Patchwork mv643xx_eth: fix SMI bus access timeouts

login
register
mail settings
Submitter Lennert Buytenhek
Date Nov. 1, 2008, 5:32 a.m.
Message ID <20081101053220.GA13348@xi.wantstofly.org>
Download mbox | patch
Permalink /patch/6770/
State Accepted
Delegated to: Jeff Garzik
Headers show

Comments

Lennert Buytenhek - Nov. 1, 2008, 5:32 a.m.
The mv643xx_eth mii bus implementation uses wait_event_timeout() to
wait for SMI completion interrupts.

If wait_event_timeout() would return zero, mv643xx_eth would conclude
that the SMI access timed out, but this is not necessarily true --
wait_event_timeout() can also return zero in the case where the SMI
completion interrupt did happen in time but where it took longer than
the requested timeout for the process performing the SMI access to be
scheduled again.  This would lead to occasional SMI access timeouts
when the system would be under heavy load.

The fix is to ignore the return value of wait_event_timeout(), and
to re-check the SMI done bit after wait_event_timeout() returns to
determine whether or not the SMI access timed out.

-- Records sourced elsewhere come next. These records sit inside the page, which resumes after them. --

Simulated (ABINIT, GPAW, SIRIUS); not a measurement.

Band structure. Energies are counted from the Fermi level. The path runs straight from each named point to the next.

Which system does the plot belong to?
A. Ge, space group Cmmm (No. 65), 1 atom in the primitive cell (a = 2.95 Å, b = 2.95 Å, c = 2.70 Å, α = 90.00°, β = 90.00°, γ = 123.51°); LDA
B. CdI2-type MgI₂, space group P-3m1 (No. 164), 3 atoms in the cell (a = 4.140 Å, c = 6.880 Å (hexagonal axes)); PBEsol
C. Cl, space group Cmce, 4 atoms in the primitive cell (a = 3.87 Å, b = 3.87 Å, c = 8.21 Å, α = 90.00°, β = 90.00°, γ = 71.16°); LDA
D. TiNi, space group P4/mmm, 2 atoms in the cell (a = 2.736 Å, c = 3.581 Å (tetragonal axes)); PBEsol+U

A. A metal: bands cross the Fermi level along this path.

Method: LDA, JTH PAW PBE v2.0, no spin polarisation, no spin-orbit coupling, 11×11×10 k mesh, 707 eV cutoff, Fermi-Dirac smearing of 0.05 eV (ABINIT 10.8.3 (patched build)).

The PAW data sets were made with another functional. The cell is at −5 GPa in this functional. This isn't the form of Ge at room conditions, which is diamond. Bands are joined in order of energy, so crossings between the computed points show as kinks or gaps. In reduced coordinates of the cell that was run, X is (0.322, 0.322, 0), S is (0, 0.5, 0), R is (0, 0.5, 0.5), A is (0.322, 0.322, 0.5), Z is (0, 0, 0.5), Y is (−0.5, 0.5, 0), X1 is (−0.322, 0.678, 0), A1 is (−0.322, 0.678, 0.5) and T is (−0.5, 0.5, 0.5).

Signed-off-by: Lennert Buytenhek <buytenh@marvell.com>
---
The commit that introduced this was added in the .28 dev cycle, so
this fix is for .28 only.  Thanks!

--
To unsubscribe from this list: send the line "unsubscribe netdev" in
the body of a message to majordomo@vger.kernel.org
More majordomo info at  http://vger.kernel.org/majordomo-info.html
Roland Dreier - Nov. 1, 2008, 5:47 a.m.
> If wait_event_timeout() would return zero, mv643xx_eth would conclude
 > that the SMI access timed out, but this is not necessarily true --
 > wait_event_timeout() can also return zero in the case where the SMI
 > completion interrupt did happen in time but where it took longer than
 > the requested timeout for the process performing the SMI access to be
 > scheduled again.  This would lead to occasional SMI access timeouts
 > when the system would be under heavy load.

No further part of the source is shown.